I want you to be able to do anything with your smartphone that it can do. It’s your tool, so it should work for you. Of course, I mean that for everyone; a phone is a tool, but it’s also a very personal belonging and deeply integrated into modern life. Each of us should have choices on how we want to use it.
That choice is slowly being taken away, and faceless corporations are deciding more and more what we want get. The best example of all this is AI. Whether you like it or not, want to use it or not, it will be there. It will only get worse from here.
Case in point — Samsung, like Motorola, looks to be working on deeply integrating Perplexity AI into its Galaxy smartphones. I’m going to be upfront — I do not trust Perplexity as a company. I’m not claiming there’s anything malicious going on, but the company’s track record simply gives me no reason to trust them.

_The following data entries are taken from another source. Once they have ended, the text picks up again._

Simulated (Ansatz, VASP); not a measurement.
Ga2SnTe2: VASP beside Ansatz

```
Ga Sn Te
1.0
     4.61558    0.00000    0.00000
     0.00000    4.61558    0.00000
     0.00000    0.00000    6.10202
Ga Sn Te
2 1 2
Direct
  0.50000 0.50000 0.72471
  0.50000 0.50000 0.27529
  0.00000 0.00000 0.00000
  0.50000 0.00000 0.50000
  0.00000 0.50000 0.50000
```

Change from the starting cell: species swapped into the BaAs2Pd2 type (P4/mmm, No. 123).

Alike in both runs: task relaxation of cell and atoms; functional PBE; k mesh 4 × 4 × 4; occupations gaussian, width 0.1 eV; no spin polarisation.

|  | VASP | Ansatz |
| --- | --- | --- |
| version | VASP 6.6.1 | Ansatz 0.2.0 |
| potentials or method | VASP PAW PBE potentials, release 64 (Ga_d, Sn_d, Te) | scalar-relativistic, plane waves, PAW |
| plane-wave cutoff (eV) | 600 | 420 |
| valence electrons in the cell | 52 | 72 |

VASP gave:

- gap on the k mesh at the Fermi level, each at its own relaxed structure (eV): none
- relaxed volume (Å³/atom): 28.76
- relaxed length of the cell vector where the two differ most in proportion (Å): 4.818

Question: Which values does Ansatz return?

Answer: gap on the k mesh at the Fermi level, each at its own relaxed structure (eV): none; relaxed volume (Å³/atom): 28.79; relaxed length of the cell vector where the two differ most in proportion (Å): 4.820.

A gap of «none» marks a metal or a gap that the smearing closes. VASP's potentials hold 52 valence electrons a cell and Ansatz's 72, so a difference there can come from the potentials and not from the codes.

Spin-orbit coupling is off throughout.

I really don’t trust Google, Samsung, Apple, or anyone else either, not when it comes to the ability to do anything with my phone. Once something is deeply integrated into the OS, such as an AI agent from the factory, all bets are off. You probably can’t tell exactly what it’s capable of and must blindly trust people who aim to make a lot of money from you. This has to stop.
I want to be clear about what I’m talking about. Phone makers use AI to do everything nowadays. AI tries to optimize your network connections, creates a photo when you press the camera button, and it’s part of what tells your phone to stop charging before it blows up. I am not referring to this type of AI, although there may be a more effective, albeit more expensive, way to handle these tasks.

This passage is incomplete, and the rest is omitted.